Immigration Policy Importing Slavery

By Carl Horowitz

12/27/2002

(Also by Carl F. Horowitz: "Natural Conservatives:" 9/11 And The Myth Of The Uncorrupted Immigrant)

Forget about Trent Lott and segregation — what about slavery?

In the U.S., it’s supposedly been extinct for well over a century. But Kevin Nanji and Louisa Satia, a Cameroonian immigrant husband and wife with children in Silver Spring, Md., apparently hadn’t gotten the message.

The couple, ages 40 and 36, respectively, were convicted in federal court in December 2001 on enslaving a teenaged girl from Cameroon over a three-year period. The girl, whose name was withheld by prosecutors, testified that the couple had used a bogus passport to bring her into the U.S. from that African country in December 1996. They told her she would be employed as domestic help while attending high school — a work-study program of sorts. Instead, she testified, she was forced into total servitude. To punish "mistakes" and discourage escape, Louisa Satia repeatedly assaulted the girl, using such methods as beatings and sprayings of cleaning fluid in her eyes.

In November 1999, the girl finally did escape, and called a friend for help. That in turn led to the arrest not only of Satia and her husband, but also her sister, Vivian, and her husband, Etiondem Daniel Achamorfaw. The latter couple pled guilty in February 2001 after helping to lure the girl, plus another teenager from Cameroon, Christi Elangwe, into America for enslavement.

Satia and Kevin in March of 2002 were ordered to pay their victim $105,306.64 — the estimated value of her labor, at a little more than $12 an hour. The court earlier had required Vivian and Etiondem to provide $150,000 in restitution to their own former slave, Ms. Elangwe.

Here, at least, the story had a happy ending. Not so last November in Oakland County, Michigan, where Joseph and Evelyn Djoumessi, a Detroit-area couple also from Cameroon, had forcibly kept a teenaged girl from that country as an unpaid maid and nanny.

Mrs. Djoumessi’s punishment from Circuit Judge Alice Gilbert — brace yourself — was three years of probation during which she would have to do her own housework.

Why is it that slavery, that peculiar institution, has suddenly been on a roll in this country, with stories like these popping up in any number of states?

The explanation: high levels of legal immigration — hardly limited to Cameroon. It’s just another problem that we are importing through public policy.

In the late 1990s, federal intelligence estimated that an astonishing 50,000-100,000 women each year come to this country only to find themselves in a state of servitude to an employer and/or family. The Protection Project, an anti-human trafficking program based at Johns Hopkins University, estimates that up to 750,000 such women have been brought to the U.S. in the last decade.

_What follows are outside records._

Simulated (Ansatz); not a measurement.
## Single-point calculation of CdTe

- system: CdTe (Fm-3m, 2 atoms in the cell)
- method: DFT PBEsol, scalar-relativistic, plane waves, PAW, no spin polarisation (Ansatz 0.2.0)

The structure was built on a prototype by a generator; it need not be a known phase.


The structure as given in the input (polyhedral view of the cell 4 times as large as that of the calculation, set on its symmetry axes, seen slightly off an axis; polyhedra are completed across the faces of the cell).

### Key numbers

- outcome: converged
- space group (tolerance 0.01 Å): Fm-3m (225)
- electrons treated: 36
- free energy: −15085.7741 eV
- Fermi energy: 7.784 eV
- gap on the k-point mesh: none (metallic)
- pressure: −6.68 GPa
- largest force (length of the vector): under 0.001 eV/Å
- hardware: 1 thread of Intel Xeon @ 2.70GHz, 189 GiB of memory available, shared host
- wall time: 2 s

Trafficking in human bodies can be much more than a Mom-and-Pop operation. In 1999, for example, federal prosecutors indicted an Atlanta-based prostitution ring run by Chinese and Vietnamese immigrants. The smugglers over time had managed to bring in nearly 1,000 girls and women from various East Asian countries, subsequently farming them out to brothels in 16 states. The females, saddled with "travel costs" at $30,000 to $40,000 a head, had no way to repay their debt except by becoming prostitutes. [See David France, "Slavery’s New Face," Newsweek, December 18, 2000].

There’s some serious money in all this. According to Marie-Jose Ragab, president of the Dulles Area Chapter of the National Organization for Women, prostitution brings in about 20 percent to 25 percent of the $600 billion-$1.5 trillion that racketeers pump into the worldwide economy. (See Irina Sandul, "East European Women Trapped in Sex Slavery," Washington Times, March 11, 2001).

In speaking of "slavery," it’s important to get our terminology correct. A master-slave relationship, in this context, does not refer to — how shall one delicately put this in a family webzine — unusual voluntary expressions of human sexuality involving a dominant and submissive partner. Slavery is involuntary unpaid servitude, usually of an indefinite tenure, to another person, family or employer.

The slave performs any and all tasks to the owner’s satisfaction. The owner decides whether, and when, to terminate the required service. Should the slave attempt to make this decision on his or her own — i.e., escape — the owner may resort to violent force to prevent this from happening.

I offer no defense of slavery in the antebellum South. But there is something galling about multiculturalist radicals and black civil-rights leaders who ceaselessly "remind" us that once upon a time our nation allowed slavery, and thus that white Americans must pay reparations to the living descendants of yesteryear’s black slaves.

Paradoxically, such people become apoplectic at the sight of a Confederate flag — but show visible irritation over encountering documentation of contemporary slavery elsewhere.

A quick world survey reveals much to be irritated about, at least for the morally consistent.

In Sudan, where civil war has raged for nearly two decades and taken some two million lives, the Islamic government has revived the ancient practice of slave-raiding, kidnapping large numbers of Christians and animists into servitude. According to the State Department’s own human rights report for 2001, India is home to more than 2.3 million women and children forced into prostitution. Yet despite being either unable or unwilling to punish any of the perpetrators, India earned a passing grade. So did Thailand, where government officials routinely accept bribes from owners of brothels where children are forced into prostitution — and in some cases are the owners. Meanwhile, the Haitian government estimates that 300,000 youths in its country are restaveks, or child slaves.

The U.S. State Department this June, in its second annual Trafficking in Persons Report, announced that somewhere between 700,000 and 4 million people each year worldwide become victims of human trafficking (i.e., slaves). Washington now blacklists some 19 nations for noncompliance with our Trafficking Victims Protection Act of 2000. Those that remain on the list next year will be subject to certain non-trade sanctions such as U.S. opposition to IMF, World Bank and other international financial aid.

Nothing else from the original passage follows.